Eric Schmidt Tries Three Different Spins to Prove Google's No Monopoly
European regulators are once again scrutinizing Google as complaints mount that the search giant is diverting traffic away from competitors in favor of their own services. But Eric Schmidt insists the only ones calling Google a monopoly are jealous haters who want to see the internet go back in time.
In a speech yesterday in Berlin, Google's executive chairman invoked the legacy of the Wright Brothers and Karl Benz in an attempt to brush off the antitrust investigations. To Schmidt, Google is just a company that took an early search engine concept—a filtered list of blue links to other websites—and turned into a site for "answers."
Maps now feel like such an integral part of search that most users probably can't imagine Google without them. It's the same with many of our changes. Your search just gets better and better over time. Google "Berlin weather" and you'll no longer get ten blue links that you need to dig through. Instead, you'll get the weather forecast for the next few days at the top result, saving you time and effort ...
Of course, competitors like Yelp and TripAdvisor don't see it that way. To them, Google is trying to consolidate internet traffic—and hoard the advertising dollars that come with it.
Schmidt tried to spin the situation by calling competitors regressive: "they'd rather [Google] go back to 10 blue links." The real threat isn't Yelp, said Schmidt, it's a scrappy startup "somewhere in a garage"—a fairly ridiculous claim for such a monopolistic company.
He then went on to describe Amazon as Google's chief competitor, noting that many customers looking to buy products begin their shopping with the retailer.
If you are looking to buy something, perhaps a tent for camping, you might go to Google or Bing or Yahoo or Qwant, the new French search engine. But more likely you'll go directly to Zalando or Amazon . . . last year almost a third of people looking to buy something started on Amazon — that's more than twice the number who went straight to Google. [...]

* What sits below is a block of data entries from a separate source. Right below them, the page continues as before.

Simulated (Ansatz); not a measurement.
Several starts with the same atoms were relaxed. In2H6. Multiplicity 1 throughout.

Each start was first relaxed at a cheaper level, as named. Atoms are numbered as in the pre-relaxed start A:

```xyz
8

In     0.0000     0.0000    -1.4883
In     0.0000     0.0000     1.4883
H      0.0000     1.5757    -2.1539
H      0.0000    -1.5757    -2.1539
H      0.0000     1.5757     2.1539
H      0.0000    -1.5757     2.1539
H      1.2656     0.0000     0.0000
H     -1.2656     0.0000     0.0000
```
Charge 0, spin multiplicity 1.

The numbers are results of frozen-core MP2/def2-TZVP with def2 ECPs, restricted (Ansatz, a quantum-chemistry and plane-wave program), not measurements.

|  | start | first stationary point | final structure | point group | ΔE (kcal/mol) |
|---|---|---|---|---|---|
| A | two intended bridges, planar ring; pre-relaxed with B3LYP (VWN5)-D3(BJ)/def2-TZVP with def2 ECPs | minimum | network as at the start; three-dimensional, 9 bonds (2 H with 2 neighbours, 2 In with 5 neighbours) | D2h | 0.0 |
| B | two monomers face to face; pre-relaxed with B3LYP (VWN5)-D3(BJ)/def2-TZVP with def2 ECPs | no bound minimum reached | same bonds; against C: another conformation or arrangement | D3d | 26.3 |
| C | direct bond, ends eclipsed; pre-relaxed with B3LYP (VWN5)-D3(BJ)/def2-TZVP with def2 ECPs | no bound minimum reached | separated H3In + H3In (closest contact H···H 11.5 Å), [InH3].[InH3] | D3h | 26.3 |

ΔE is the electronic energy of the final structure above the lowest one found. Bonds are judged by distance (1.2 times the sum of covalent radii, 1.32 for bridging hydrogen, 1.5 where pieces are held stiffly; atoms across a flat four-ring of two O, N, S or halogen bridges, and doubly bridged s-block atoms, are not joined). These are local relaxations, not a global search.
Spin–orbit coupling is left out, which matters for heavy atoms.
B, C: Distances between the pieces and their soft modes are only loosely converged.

But, really, our biggest search competitor is Amazon. People don't think of Amazon as search, but if you are looking for something to buy, you are more often than not looking for it on Amazon . . .
Emphasis added. Never once did Schmidt acknowledge that the two sites are selling different products—Amazon is in the business of selling you goods; Google is in the business of selling your data.
Just prove how little Google is concerned with this "monopoly" allegation, Schmidt tried yet another tactic, insisting that Google is not a utility in the classic sense:
The reality is that Google works very differently from other companies that have been called gatekeepers, and regulated as such. We aren't a ferry. We aren't a railroad. We aren't a telecommunications network or an electricity grid . . . No one is stuck using Google.
Schmidt is technically correct—no one is stuck using Google, and there are scores of largely inferior competitors people could switch to. However, Google is the default search engine on most browsers, and consumers are too confused or lazy to swap it out for a viable alternative.
It's hard not to see Google as the railroad of the internet when nearly 90 percent of British search queries run through the site.